Re: [Durus-users] PersistentDict vs BTree

On 10/5/06, Jesus Cea  wrote:
> That is right. There are a lot of things Mike Orr must evaluate: For
> example, if any process is modifying the PersistentDict, readers must
> fetch it entire again (31 MB), while a BTree will only reload the
> modified nodes.

It's truly read-only.  If the data is updated, I assemble the database
on another computer, and stop the server while I'm copying it over.
The reason it's read-only is to avoid needing file-write permission in
the standalone version  people run on laptops. Some of our target user
organizations are very strict about what software can be installed.
(It does actually use a browser cookie, and users can download their
data to a file and re-upload it later to the application, but that's
different because the user is explicitly doing this through the
browser.)

> Also a PersistentDict commit will write 31 MB to
> storage, for example.

I get that now from the import routine, and it takes thirty seconds. I
build the entire database before committing it to eliminate any
obsolete objects wasting space in the database.  Though I do pack it
afterwards anyway.

> The Durus 3.5 "bulk object loader" method would probe useful here.

I'll try David's crawler suggestion and see if that improves anything.

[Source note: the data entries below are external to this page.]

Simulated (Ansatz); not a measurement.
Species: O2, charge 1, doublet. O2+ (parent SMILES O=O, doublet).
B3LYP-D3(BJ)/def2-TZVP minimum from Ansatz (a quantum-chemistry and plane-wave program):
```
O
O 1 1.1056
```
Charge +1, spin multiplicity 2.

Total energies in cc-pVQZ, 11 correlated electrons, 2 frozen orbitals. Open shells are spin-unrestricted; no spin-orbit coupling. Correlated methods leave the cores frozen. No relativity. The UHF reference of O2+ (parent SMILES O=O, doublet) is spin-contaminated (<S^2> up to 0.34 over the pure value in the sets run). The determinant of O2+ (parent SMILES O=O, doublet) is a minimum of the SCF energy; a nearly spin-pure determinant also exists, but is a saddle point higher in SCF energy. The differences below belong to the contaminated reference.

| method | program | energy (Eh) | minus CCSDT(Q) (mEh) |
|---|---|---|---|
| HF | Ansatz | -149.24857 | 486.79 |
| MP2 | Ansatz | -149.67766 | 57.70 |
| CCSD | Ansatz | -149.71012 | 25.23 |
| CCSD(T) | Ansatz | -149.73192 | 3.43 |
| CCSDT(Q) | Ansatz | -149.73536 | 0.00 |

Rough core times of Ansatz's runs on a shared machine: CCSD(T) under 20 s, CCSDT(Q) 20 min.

One thing I've been stunned about is the advanced search, which I just
finished writing.  It goes through every record aplying arbitrary
evaluators to it (field1 contains "foo"? field2 > 5.0?), and it takes
less than three seconds even with complex criteria that return 1000+
results. Something in the simple search is bogging down with terms
that return a lot of results (e.g., "lor" for chlorine, chlorazol,
etc), in spite of the index dictionaries/tables I wrote to speed it
up. So I may have to implement the simple search in terms of the
advanced search, pulling all records and not using indexes,
counterintiutive as it sounds.

--
Mike Orr